The Isis Project

We also thought about stowage. A 5.8m long, 2m wide RIB has about 1×4.4m =4.4m2 of floor space inboard making the cylinder rack for kit storage a necessity and leaving very little room for moving about. Sitting on the tubes is the only way for people to be acomodated and this means only the cox’n can see ahead in many configurations.

oxford-divers-isis-layout

By comparison a 1.8m wide DORY has a 1.5×4.2m = 6.3m2 clear deck giving about 40% more space whilst being an overall smaller boat.

Hard sides means that climbing in over the gunnels is pretty tough so a DORY needs a ladder to enable simple diver recovery and that means stowage.

After some deliberations we decided to go ahead with the project and see what kind of boat we could get. Our aim was a dive platform that could be used inshore in support of shore based diving, and for some offshore sites ~6nm offshore.

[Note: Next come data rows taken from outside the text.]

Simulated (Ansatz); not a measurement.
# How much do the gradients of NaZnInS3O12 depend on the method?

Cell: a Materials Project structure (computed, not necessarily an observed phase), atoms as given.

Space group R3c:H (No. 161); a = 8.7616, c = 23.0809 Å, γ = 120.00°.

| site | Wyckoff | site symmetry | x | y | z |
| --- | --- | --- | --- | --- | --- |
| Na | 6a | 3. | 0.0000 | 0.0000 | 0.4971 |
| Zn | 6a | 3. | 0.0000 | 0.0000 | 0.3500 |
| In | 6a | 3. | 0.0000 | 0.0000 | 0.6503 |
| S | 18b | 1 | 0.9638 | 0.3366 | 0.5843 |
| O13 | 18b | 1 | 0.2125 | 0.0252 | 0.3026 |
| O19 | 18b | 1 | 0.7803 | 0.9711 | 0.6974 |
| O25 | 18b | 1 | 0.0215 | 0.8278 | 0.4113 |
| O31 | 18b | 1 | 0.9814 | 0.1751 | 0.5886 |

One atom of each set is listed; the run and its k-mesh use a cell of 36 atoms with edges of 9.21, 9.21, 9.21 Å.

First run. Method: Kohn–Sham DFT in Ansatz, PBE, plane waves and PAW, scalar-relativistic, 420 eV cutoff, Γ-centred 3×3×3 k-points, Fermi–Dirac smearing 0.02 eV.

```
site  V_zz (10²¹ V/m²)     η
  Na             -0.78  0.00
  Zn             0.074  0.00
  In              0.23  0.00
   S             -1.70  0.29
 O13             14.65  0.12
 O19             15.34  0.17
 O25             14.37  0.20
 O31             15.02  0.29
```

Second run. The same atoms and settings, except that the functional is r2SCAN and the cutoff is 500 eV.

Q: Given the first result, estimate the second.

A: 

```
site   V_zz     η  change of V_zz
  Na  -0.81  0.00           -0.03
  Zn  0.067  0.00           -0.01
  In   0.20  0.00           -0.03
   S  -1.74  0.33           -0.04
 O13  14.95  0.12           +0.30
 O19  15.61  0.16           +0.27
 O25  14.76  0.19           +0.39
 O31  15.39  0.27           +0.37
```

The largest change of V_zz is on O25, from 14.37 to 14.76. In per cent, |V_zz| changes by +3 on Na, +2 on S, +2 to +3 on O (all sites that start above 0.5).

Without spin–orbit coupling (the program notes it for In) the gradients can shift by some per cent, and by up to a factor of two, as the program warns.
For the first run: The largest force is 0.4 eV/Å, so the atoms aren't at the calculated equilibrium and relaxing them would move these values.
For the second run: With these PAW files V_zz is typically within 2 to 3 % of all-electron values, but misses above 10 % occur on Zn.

oxford-divers-isis-layout-2

We wanted

  1. to get 6 divers plus a boathandler aboard with full kit,
  2. to get something in excess of 15 knots to shorten journey times to about 30mins,
  3. to have full dive capability to find sites with GPS and locate submerged objects with sonar,
  4. to have a simple light ladder capable of being climbed with fins on,
  5. to have a boat light enough to be carried on an unbraked trailer and towed by any car.

Some early concept drawings showing what we hoped to achieve and how the ladder and stowage would work are shown below. We planned to avoid a cylinder rack and store aqualungs on the floor beneath the seats. So far this has worked although we may well end up going for a cylinder rack as it frees up more space to kit up.